Tuning into our body’s natural somatic response during the holiday season can help you manage stress levels in your body. When navigating stress, I often instruct my clients to ask themselves these 3 things:

1. What sensation in my body tells me that I am feeling this way?

2. What words can I use to describe these bodily sensations?

3. What emotion am I feeling?

Then, follow through with a physical comfort technique which aims to regulate your body responses and nervous system. An example is to try this:

1. Find a comfortable place to sit or lie down.

2. Feel your feet on the floor or couch/bed/chair, and notice how they are being supported.

3. Rest your hands on your lap or belly; notice the feeling of your hands resting on your lap or on your belly.

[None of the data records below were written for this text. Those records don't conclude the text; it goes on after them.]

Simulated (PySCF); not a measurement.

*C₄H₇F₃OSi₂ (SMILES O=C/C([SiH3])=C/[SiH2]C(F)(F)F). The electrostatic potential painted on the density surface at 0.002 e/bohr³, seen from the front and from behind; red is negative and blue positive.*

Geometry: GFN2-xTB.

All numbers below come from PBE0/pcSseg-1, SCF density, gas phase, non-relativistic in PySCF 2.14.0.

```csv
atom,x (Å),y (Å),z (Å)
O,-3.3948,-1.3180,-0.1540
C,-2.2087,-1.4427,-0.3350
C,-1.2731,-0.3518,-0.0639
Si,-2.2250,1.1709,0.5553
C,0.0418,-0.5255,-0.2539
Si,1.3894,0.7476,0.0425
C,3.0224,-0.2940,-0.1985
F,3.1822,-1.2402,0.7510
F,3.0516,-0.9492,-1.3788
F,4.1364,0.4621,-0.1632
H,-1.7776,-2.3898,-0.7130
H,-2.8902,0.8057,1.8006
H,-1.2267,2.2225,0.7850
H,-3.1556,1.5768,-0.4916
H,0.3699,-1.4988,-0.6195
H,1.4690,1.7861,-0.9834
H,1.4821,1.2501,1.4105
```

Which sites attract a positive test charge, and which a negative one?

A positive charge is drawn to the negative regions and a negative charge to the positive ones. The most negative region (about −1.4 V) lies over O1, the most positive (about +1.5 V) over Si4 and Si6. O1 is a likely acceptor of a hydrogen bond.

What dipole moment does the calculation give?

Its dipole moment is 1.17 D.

4. Pay attention to how your hands and arms are being supported.

5. If you are sitting, notice your back being supported by the chair; if laying down, notice what is holding you and how that feels.

6. Adjust your posture until you find yourself feeling completely comfortable.

7. Use your senses to connect with sensations around the room (colors, shapes, sounds, smell)

8. Use your internal senses to connect with a pleasant sensation with you.

9. Draw your attention to each of those sensations for a few moments at a time.

10. Notice the physical and emotional comfort they generate.

This is a practice you can use daily during the holiday season as a tool to help you connect and release stress from your body.